Whitbread Winner

After reading Mark Haddon’s The Curious Incident of the Dog in the Night-Time on my three-leg flight from Baltimore to San Francisco this past Saturday, I returned to the blogosphere to find everyone (TEV, Return of the Reluctant, Maud, etc.) pointing to its recent receipt of the Whitbread prize for best novel of the year. I’m glad to see it getting recognition, and I’m sure that it will indeed turn into the “huge bestseller” they’re predicting it will become (I was under the impression it was already there).

Mark’s astute review at The Elegant Variation convinced me to bump it up in the queue, and I was glad I did. Two of Mark’s excerpts from the book sealed my interest. Here’s one:

This is what Siobahn says is called a rhetorical question. It has a question mark at the end, but you are not meant to answer it because the person answering it already knows the answer. It is difficult to spot a rhetorical question.

And here’s the other:

I think [metaphor] should be called lie because a pig is not like a day and people do not have skeletons in their cupboards. And when I try and make a picture of the phrase in my head it just confuses me because imagining an apple in someone’s eye doesn’t have anything to do with liking someone a lot and it makes you forget what the person was talking about.

The autistic narrator’s struggles with any nonliteral use of language (including metaphor, irony, sarcasm, etc.) reminded me much of Jonathan Safran Foer’s narrator in Everything Is Illuminated, who simply can’t seem to grasp the nuance of idiom in English, his second language. This risky style makes both books incredibly compelling, but, for me, it also makes both books ultimately a little disappointing, perhaps inevitably.

In all, Haddon does a remarkable job of maintaining this difficult device without it becoming too forced or tiresome. (However, I was glad that the book was short. I’m not sure how much longer it could stay fresh and interesting.) This unique voice and perspective provides an interesting access to the story and naturally highlights significant developments in the plot, which might otherwise have slipped right by unnoticed.

The downside of this perspective is that it is heartbreaking to spend a whole book with a character who can’t actually feel (or at least express) the emotions that I, as a reader, require for a completely satisfying story. Though there is some resolution at the end of the book, I couldn’t help feel the disconcerting paradox that a) the narrator never authentically feels or understands the motivations of the people who love him (or even what love itself is, aside from protection and providing food) or his own emotional response to problems that befall him and his family, and yet b) he is obviously affected by these complex issues, yet he never really comes to terms with them.

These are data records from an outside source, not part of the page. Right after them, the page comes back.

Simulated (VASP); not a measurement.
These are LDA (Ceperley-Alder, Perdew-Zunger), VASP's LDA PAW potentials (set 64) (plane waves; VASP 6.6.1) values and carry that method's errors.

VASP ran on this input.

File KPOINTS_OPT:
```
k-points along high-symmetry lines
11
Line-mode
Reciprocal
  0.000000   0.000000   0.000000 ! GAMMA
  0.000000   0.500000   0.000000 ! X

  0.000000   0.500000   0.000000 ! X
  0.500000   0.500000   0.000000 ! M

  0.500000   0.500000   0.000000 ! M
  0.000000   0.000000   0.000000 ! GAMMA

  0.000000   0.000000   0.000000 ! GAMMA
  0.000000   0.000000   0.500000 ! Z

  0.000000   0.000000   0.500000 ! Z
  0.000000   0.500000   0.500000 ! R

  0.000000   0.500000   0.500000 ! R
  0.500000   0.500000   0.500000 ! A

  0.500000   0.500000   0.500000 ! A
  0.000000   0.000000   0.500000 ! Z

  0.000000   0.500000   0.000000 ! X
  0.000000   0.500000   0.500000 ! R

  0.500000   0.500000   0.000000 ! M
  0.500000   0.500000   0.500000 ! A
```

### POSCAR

In the end, I felt the most empathy for the boy’s father, who feels the weight of everything enough for both him and his son. I’m sure I’m not explaining this well at all. As I say, perhaps this dissatisfaction is inevitable, given the structure of the book. Perhaps it’s built into the book to show how hard autism is on the families. I guess I just wanted, just once, to hear the narrator be able to say, “That made me feel sad.” That would have been enough resolution for me.

A final aside: after the narrator states early on in the book that “this is a murder mystery novel,” I was mildly disappointed a few pages later to discover that it actually was not a murder mystery novel. Of course, my reaction isn’t really a criticism of the book. For the most part, after I realized what was going on, I liked the precedent that this deception set and was happy to be led by the narrator throughout the rest of the book, even if (perhaps especially because) he couldn’t be trusted to give me the whole story.